Planning, not modular, key to housing crisis

The National Federation of Builders has claimed that modular housing will not and cannot solve the housing crisis, arguing that planning changes holds the key to successful change.

The House Builders Association, the house building division of the National Federation of Builders, suggests that Britain has enough building capacity to meet the government’s ambition of 300,000 homes new homes every year, but it doesn’t have a planning system that allows for those homes to be built.

Whilst modular housing is often championed as the silver bullet solution to the housing crisis, the facts remain that you cannot start building unless you have planning permission. The real reason we cannot solve the housing crisis, argues the NFB, is because the planning process is unfit to solve it.

Local plans, which allocate sites for housing, often focus on large and slow-to-deliver sites, requiring heavy infrastructure investment to be made uncontroversial. Despite being vital to meeting demand, relying primarily on large sites outside existing communities is not getting the right homes built in the right places.

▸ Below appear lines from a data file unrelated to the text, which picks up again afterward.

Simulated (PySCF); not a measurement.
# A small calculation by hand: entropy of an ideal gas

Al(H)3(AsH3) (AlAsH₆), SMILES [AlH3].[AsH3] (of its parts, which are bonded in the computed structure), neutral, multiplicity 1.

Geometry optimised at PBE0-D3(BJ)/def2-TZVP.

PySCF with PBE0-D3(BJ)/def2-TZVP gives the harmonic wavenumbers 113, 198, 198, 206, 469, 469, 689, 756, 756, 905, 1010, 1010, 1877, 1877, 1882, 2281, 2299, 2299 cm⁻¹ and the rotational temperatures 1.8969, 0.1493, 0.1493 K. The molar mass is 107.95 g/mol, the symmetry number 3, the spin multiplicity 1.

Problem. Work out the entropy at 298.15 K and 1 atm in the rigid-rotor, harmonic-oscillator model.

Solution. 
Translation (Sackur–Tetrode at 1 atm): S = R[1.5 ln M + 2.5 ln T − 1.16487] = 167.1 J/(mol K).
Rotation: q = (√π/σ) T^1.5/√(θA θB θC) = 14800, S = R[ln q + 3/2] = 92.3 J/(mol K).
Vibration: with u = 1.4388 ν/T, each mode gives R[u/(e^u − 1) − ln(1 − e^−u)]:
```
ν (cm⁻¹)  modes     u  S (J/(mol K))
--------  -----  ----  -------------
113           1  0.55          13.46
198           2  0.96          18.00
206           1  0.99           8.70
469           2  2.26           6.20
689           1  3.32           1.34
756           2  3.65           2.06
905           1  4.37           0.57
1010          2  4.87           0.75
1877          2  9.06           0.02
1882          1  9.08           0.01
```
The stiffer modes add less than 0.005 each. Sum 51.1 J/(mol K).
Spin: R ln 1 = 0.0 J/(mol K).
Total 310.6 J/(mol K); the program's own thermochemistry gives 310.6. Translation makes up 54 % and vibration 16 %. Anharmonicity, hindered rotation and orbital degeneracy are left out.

The planning process itself is expensive, slow and unfit for purpose. Approximately 42 per cent of minor residential planning applications and 75 per cent of major are subject to extension of time requests, environmental impact assessments or performance agreements. This means that the 13 week statutory period for planning applications often increases to six months or, in some cases, years.

Rico Wojtulewicz, head of housing and planning and the House Builders Association, says that the housing crisis exists because the planning process rejects the right homes in the right places. Modular housing cannot fix the housing crisis, only planning reform can. He says that, unless planning reform is the focus of the conversation, we won’t need 300,000 new homes to meet demand in two years, we will need 540,000.